Review: Bowers Group Suppressors

Recently my friend Chris with Campbell Defense has become a Bowers retailer. He asked if I wanted to review a few of the Bowers suppressors, and it took me about a tenth of a second to respond with a yes!

The suppressors by Bowers Group are well known for their affordability and light weight, but as an added bonus they make a plethora of full auto rated submachinegun cans. I am a huge fan of sub-guns due to their low recoil, cheap ammo, and cheap parts (generally speaking), and it just seems like a suppressor isΒ  a great accessory for any sub gunner.

Chris brought out a CAC 45 threaded for my Lage equipped M10, a VERS 9 with an UZI adapter, and a VERS 9s (a compact version of the VERS 9). Below is my M10 with the CAC 45:

As per Bower’s website, “This suppressor is also suitable for 9mm and subsonic .30 caliber applications such as the .300 Whisper. It is 11.25” overall and 1 ¾” diameter. It is strong and light, weighing approximately 18 oz.” Retail is listed at $485 as well, which is a great price for a great suppressor.

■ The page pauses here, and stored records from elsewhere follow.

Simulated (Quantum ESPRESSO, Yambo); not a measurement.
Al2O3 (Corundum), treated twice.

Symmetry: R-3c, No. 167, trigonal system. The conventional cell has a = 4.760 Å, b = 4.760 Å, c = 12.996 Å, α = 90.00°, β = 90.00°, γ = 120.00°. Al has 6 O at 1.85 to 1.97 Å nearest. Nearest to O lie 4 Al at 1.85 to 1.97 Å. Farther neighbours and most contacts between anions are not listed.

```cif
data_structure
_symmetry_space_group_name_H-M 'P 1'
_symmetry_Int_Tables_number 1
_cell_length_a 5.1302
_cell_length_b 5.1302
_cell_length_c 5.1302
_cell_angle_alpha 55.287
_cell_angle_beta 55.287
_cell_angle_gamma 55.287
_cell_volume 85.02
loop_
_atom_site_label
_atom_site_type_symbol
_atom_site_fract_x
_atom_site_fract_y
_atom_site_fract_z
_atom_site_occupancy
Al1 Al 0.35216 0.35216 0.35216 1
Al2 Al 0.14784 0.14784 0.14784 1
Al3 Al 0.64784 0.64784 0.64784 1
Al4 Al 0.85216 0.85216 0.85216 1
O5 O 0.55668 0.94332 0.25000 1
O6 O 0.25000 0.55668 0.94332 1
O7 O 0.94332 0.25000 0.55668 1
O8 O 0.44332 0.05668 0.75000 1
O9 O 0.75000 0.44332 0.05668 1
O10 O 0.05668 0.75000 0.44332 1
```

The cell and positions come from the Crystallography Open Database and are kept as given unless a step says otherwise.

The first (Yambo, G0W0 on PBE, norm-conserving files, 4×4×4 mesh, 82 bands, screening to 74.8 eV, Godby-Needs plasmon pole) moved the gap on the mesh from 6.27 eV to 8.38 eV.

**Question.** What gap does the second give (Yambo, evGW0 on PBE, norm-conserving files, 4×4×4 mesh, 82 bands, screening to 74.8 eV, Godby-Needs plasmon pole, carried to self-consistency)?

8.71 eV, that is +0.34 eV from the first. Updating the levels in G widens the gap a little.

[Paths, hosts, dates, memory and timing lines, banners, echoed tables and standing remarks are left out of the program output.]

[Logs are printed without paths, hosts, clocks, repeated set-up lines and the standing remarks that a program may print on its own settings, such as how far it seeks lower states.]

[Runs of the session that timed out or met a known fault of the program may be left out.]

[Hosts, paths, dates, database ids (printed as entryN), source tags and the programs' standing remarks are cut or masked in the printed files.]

The dedicated 9mm can with UZI adapter was neat. The suppressor’s attachment point replaces the barrel nut on the UZI and installation is quick and easy. Unfortunately all we had that day was supersonic ammo, but that did not stop us from getting in some excellent trigger time!


Of course reviewing suppressors is hard, as it is difficult to describe the sound reduction, so I have shot a video to display them in action:

As you can see, the Bowers suppressor put a smile on my face, and with the new ATF eforms, transfer times have dipped back down to 2 and a half months (if you use the system rather than mailing forms the old fashioned way).

Now for the bullet points:

The Good:

  • Affordable
  • Quiet
  • Light
  • Multiple mounting systems available
  • Mounts interchange in seconds with just a wrench
  • Multi-caliber rated

The Bad:

  • NFA hassle of $200 tax and a wait (not Bower’s fault in the slightest)
  • Extra adapters are pricey, and the UZI mount is $100 more

The Ugly:

  • POI shift was about a foot high and right at 20 yards

All in all, I don’t think you can go wrong with a can from Bowers Group. If you own one, I would love to hear your feedback in the comments as well!

Alex C.

Alex is a Senior Writer for The Firearm Blog and Director of TFBTV.


  • BryanS

    That NFA tax is a great motivator to get politically active and educate lawmakers. Suppressors are not firearms themselves, and should not be regulated as such.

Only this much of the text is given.